Prime sinister: Under Narendra Modi, India has become a less welcoming place for religious minorities. Credit: Wikimedia Commons

You got some bad dudes coming in,” Donald Trump told the West Virginia crowd. It was the end of September 2018, and the president was trying to rally his base before the midterms. Democrats, Trump warned, wanted open borders. They wanted sanctuary cities that “unleash violent predators” and leave “innocent Americans” at the mercy of “really ruthless animals.”

Several days before—and thousands of miles away—the president of India’s governing Bharatiya Janata Party (BJP) delivered a similar address. “There are illegal infiltrators in Delhi,” Amit Shah said. “Like termites, they have eaten the future of the country. Shouldn’t they be uprooted?” The audience cheered, and Shah pointed toward the crowd. He accused the BJP’s rivals of being too cowardly to deal with undocumented immigrants, people who “enter here, throw bombs, and kill innocent citizens.”

To an American, Indian politics can seem impossible to follow. There are more than thirty-five parties with seats in the country’s national parliament, many specific to particular linguistic communities. Together, they serve nearly 900 million registered voters, an electorate more than four times the size of America’s and close to twice as large as the population of the entire European Union.

But the country’s seventeenth general election featured many themes that Westerners would recognize. The country’s leader, Prime Minister Narendra Modi, who won reelection, is a right-wing nationalist widely seen as having made India a less tolerant place for minorities. Religious hate crimes have increased more than fivefold since Modi and the BJP came to power in 2014. Most of the perpetrators are part of the country’s vast Hindu majority. Most of the victims belong to the country’s population of 190 million Muslims.
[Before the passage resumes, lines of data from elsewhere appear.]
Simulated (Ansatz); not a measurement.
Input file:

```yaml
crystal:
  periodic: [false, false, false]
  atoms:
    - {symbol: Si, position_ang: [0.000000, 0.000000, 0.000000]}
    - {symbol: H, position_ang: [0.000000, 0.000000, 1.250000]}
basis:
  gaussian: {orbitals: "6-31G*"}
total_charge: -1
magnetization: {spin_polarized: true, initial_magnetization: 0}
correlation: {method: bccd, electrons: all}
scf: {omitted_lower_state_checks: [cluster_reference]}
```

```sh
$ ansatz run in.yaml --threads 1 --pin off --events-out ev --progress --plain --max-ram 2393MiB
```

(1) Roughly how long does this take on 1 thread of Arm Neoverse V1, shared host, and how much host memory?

“The BJP has always been known for its Hindu nationalism, which, more often than not, translates into anti-Muslim ideology on the ground,” Paranjoy Guha Thakurta, a prominent Indian journalist, told me. When the party and its supporters speak about immigrants, “the whole idea is to whip up a kind of xenophobic, jingoistic sentiment, where the enemy is perceived to be the Muslim refugees who are reportedly taking over.”

This isn’t just through speeches. India has right-wing TV networks where anchors angrily berate liberals as unpatriotic. The country is experiencing its own fake-news epidemic. And during the 2019 contest, activists and journalists reported that millions of Indian citizens may have been purged from voter rolls. Most of those missing appeared to be Muslims, low-caste Hindus, and women.

“India is several years further along down a path of vicious nationalism than we are,” said Audrey Truschke, a professor of Indian history at Rutgers University. “It’s a wake-up call to be more proactive.”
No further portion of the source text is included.